Statistics Canada has introduced some new nomenclature to the world of Canadian population data. This is important to those tracking changes in where people are moving and choosing to live and for the analysis of all sorts of issues like access to care and equity in services across the rural-urban continuum. From now on small towns and villages as small as 1,000 will no longer be grouped together with places like Ottawa or Toronto and be classified only as “urban areas”.
Places with more than a 1000 people and a density of more than 400 people per sq. kilometre will now be identified collectively as “population centres” these will be sub-divided into three groups as:
Ø small population centres being those between 1,000 and 30,000 people;
Ø medium population centres being those between 30,000 and 100,000 people; and,
Ø large population centres being anything over 100,000.

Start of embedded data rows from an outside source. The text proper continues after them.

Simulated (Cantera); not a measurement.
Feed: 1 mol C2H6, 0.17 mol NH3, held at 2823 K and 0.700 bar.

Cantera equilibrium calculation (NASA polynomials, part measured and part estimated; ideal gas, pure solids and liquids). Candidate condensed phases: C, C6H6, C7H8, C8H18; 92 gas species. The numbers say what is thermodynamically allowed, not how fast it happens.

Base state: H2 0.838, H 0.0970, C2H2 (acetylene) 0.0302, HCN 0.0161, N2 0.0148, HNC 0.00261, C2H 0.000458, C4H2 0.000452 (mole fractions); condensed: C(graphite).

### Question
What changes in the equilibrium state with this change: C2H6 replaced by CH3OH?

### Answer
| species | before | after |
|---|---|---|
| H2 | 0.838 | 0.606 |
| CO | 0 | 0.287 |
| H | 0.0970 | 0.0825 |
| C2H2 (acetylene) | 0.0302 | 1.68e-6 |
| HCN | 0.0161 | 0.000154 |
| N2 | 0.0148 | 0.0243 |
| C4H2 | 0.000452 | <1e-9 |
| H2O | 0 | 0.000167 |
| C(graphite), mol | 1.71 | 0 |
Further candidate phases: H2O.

“Rural areas” in the Statistics Canada meaning remains all territory not meeting the two tests of greater than 1,000 people and with a density of at least 400 people per sq. kilometre.
Further explanation can be found here: http://www.statcan.gc.ca/subjects-sujets/standard-norme/sgc-cgt/urban-urbain-eng.htm
This move is welcome and should help with better interpretation of statistics the agency provides. (This won’t really help in any way with the misguided government shift to do away with the mandatory long form census that occurred this past summer, despite widespread appeals to rethink the matter. That is still going to be a problem for people seeking to understand rural realities.)
As far as the Rural Ontario Institute is concerned we certainly regard rural Ontario as more than just the territory being farmed or sparsely populated northern geography – small population centres are certainly part of what we see as rural. When we look around rural Ontario we view a rich fabric of small towns and communities interwoven with the countryside and surrounding forests, we see the interdependence of our social, economic and environmental systems and the many mutually beneficial relationships between country and city. We understand the need for categories but have the perspective that people don’t divide their lives so neatly and many rural folk, the goods we produce and use, as well as the energy, air and water we rely on cross back and forth across those boundaries every day.